Top: DJ Spydamonkee at his club Tha Beatlounge on RCA. Photo: Kittipong June Tangkamonkit

Metee Quanbooncham, aka DJ Spydamonkee, is one of the pioneers in Thailand’s Turntablist scene. With a career that has spanned two decades, it is a title he deserves.

Those new to the whole DJ culture thing might be confused with the word turntablist. Turntablism is the art of using a turntable and mixer to create music in a way more commonly known as scratching. All this waka-waka scratch stuff may look easy, but there’s quite a lot of theory and practice. I’d say it’s on the same level as learning any other musical instrument only there are no rules and experimentation is the driving force.

Notes from the Underground - Mongkorn 'DJ Dragon' TimkulOutside of the underground scene, many know Spydamonkee as the official DJ for superstar rapper Joey Boy, an occupation he’s had for over 10 years. But his original claim to fame came in 1997, when he he was the second DJ to represent Thailand at the DMC World Finals, a DJ competition where the best turntablists in the world compete for supremacy.

Besides being an in demand DJ and wowing crowds with his amazeballs turntable tricks, the DJ also runs Tha Beatlounge, a small club space on Bangkok’s Royal City Avenue. It’s here where we met to talk.

Originally a three-floor office space, the top floor was converted into Spydamonkee’s recording studio with the middle and bottom floors used for the club, where people flock to on weekends to listen to DJs show off their skills. There’s a community vibe here and it’s the venues open-arms policy toward any DJ who wants to perform that has made it the go-to place in both the hip-hop and turntablist scenes.

To the surprise of many of its dedicated clubbers, Spydamonkee said he was closing the doors forever earlier this year, but as he explained to me, he re-opened it fully renovated in May in the true spirit of YOLO.

It’s here at Tha Beatlounge that serves as the location for our interview. Inside on the renovated club’s brick walls are pictures of all the legendary Turntablists that have graced the decks at Beat Lounge. With all the hip-hop album sleeves strewn on the walls, it gives off a Jazz club vibe.

Mongkorn Timkul: What made you interested in scratching and turntablism?

Spydamonkee: Well I got into this after you and Khan (Thaitanium). I was just a skater kid at that time and a lot of the music in skate video’s got me interested in hip-hop.I used to play in metal bands when I was a kid, and what I like as a turntablist is that we play the turntable like an instrument. Club DJs mix for people to dance, but we do this for people who want to see a performance.

MT: You spent your college years in San Francisco, is that where you honed your skills?

SM: I was always eager to learn but back in those days there weren’t many places in Bangkok that I could learn. So yeah I really excelled in learning techniques when I went to the states.

MT: You’ve been Joey Boy’s official DJ for his whole career. It must be quite a fun and glamorous job.

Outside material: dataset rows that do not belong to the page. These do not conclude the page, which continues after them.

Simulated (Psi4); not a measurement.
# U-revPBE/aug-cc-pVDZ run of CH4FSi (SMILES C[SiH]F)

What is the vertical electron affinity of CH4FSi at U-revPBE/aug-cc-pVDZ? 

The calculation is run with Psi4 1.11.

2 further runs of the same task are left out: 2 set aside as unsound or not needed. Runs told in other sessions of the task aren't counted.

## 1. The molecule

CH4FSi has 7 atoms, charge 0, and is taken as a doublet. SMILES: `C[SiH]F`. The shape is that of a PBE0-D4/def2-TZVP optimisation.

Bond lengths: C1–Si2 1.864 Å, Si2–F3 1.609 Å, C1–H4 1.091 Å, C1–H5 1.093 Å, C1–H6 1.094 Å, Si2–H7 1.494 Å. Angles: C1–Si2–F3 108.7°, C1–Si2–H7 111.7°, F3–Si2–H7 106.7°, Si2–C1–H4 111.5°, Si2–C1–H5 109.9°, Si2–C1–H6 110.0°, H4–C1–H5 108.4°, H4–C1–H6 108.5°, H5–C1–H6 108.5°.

SM: Honestly after 10 years it’s like another job, but every time I perform I learn new things like how to interact with people, how to perform on stage and and how to move the crowd.

MT: Tha Beatlounge has always supported underground hip-hop in Thailand, everyone was shocked when you decided to close it. What made you change your mind and reopen it again?

SM: Five years ago I opened Tha Beatlounge because I needed a space for my personal recording studio, which is on the top floor.  The downstairs space didn’t have anything, so I decided to build a bar so my friends and I could chill. Another reason is I hate going to clubs where I don’t like the music, also I want the place to be a community center where people can hear good music from all subcultures. I was gonna close it, but I believe in the place and that people still want something different, plus I was worried that if I didn’t give it another shot I’d really regret it in the future.

MT: A lot of kids nowadays are attracted to DJing because they see other DJs, especially those doing EDM, and it looks so “easy.” How do you feel about the current state of the Turntablist scene in Thailand?

DJ Spydamonkee. Photo: Kittipong June Tangkamonkit
DJ Spydamonkee. Photo: Kittipong June Tangkamonkit

SM: Some people, they want to be a DJ because they want to be the center of attention. To me some DJs get paid a million baht for a set not because they’re good but because they have a really good marketing team working for them. Being a turntablist is not that hard, but most importantly you have to practice a lot. I think it’s something that everyone can enjoy, all you have to do is open your mind and try it and enjoy the sound that you create. There’s no right or wrong.

MT: The last time I saw you DJ was when we both competed in Red Bull Thre3style. You were the crowd favorite that night but unfortunately didn’t take the win. But I got a deeper appreciation of what you do and wonder if you plan on competing again?

SM: (Rolls his eyes) Fuck Red Bull! I don’t believe in battles anymore, you know why? Because this is music and you can’t judge music. Battling can be cool because it can tell you where your skills are at but nowadays, especially in Thailand, it’s about the marketing. Fuck Red Bull.